New York’s attorney general joins criminal inquiry into Trump Organization
By Danny Hakim, William K. Rashbaum and Ben Protess
NEW YORK – Donald Trump and his family came under increasing pressure from New York investigators after the attorney general’s office said Tuesday (18) it was working alongside the Manhattan district attorney in an ongoing criminal fraud investigation.
The two offices have been conducting parallel investigations for more than a year, although the inquiry by the office of New York’s attorney general, Letitia James, has been a civil one, meaning it could result in a lawsuit or fines. The Manhattan district attorney, Cyrus Vance, has been conducting a criminal investigation, which could result in charges.
The new development, first reported by CNN, was disclosed after the attorney general’s office wrote to the Trump Organization in recent days notifying it that information collected as part of the civil inquiry could now be used as part of a criminal investigation.
“We have informed the Trump Organization that our investigation into the organization is no longer purely civil in nature,” Fabien Levy, a spokesperson for James, said in a statement. “We are now actively investigating the Trump Organization in a criminal capacity, along with the Manhattan DA. We have no additional comment at this time.”
A lawyer for the Trump Organization did not immediately respond to a request for comment, although in the past, Trump, a Republican, has attacked both investigations as politically motivated fishing expeditions. Vance and James are both Democrats.
The long-running criminal investigation by the Manhattan district attorney has focused on an array of potential financial crimes at the Trump Organization, including tax- and bank-related fraud. In particular, the prosecutors are examining whether Trump’s company inflated the value of his properties to obtain favourable loans and lowered the values to reduce taxes.
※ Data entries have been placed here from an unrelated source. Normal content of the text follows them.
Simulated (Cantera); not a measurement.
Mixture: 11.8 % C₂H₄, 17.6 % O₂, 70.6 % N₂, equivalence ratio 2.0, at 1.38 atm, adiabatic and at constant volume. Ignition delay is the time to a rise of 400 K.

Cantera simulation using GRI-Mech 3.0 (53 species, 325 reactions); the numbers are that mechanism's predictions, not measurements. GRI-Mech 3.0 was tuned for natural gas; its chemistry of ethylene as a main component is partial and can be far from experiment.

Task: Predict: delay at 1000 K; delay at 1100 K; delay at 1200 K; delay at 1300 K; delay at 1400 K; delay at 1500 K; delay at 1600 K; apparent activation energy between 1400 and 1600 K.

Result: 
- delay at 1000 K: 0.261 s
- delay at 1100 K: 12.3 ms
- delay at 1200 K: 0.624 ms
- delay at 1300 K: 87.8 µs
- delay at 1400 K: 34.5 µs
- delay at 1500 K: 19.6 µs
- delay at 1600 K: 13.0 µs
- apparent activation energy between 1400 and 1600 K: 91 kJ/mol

For months, the district attorney’s office has focused on Trump’s long-serving chief financial officer, Allen Weisselberg, mounting an aggressive effort to gain his cooperation against Trump and the Trump Organization, according to people with knowledge of the matter. As part of that effort, the district attorney has subpoenaed records from Weisselberg’s bank and the private school in Manhattan that his grandchildren have attended.
It is unclear what role James’ office will play in that aspect of the investigation. In the collaboration, two assistant attorneys general from James’ office are joining the district attorney’s team, people with knowledge of the matter said.
But her office will not be conducting its own independent criminal investigation. She is continuing her civil inquiry, which focuses on some of the same strands as the district attorney’s sweeping criminal inquiry. Both offices have been investigating some of the same Trump properties, including his Seven Springs Estate in Westchester County.
As part of its inquiry, Vance’s office obtained eight years’ worth of Trump’s tax returns, among other financial records, but only after Trump aggressively fought the effort, resulting in a long-running legal battle that twice reached the U.S. Supreme Court.
A spokesperson for the district attorney’s office declined to comment.
Trump is also facing a criminal investigation in Georgia, where the district attorney in Fulton County is looking into his attempts to reverse the outcome of the presidential election in the state.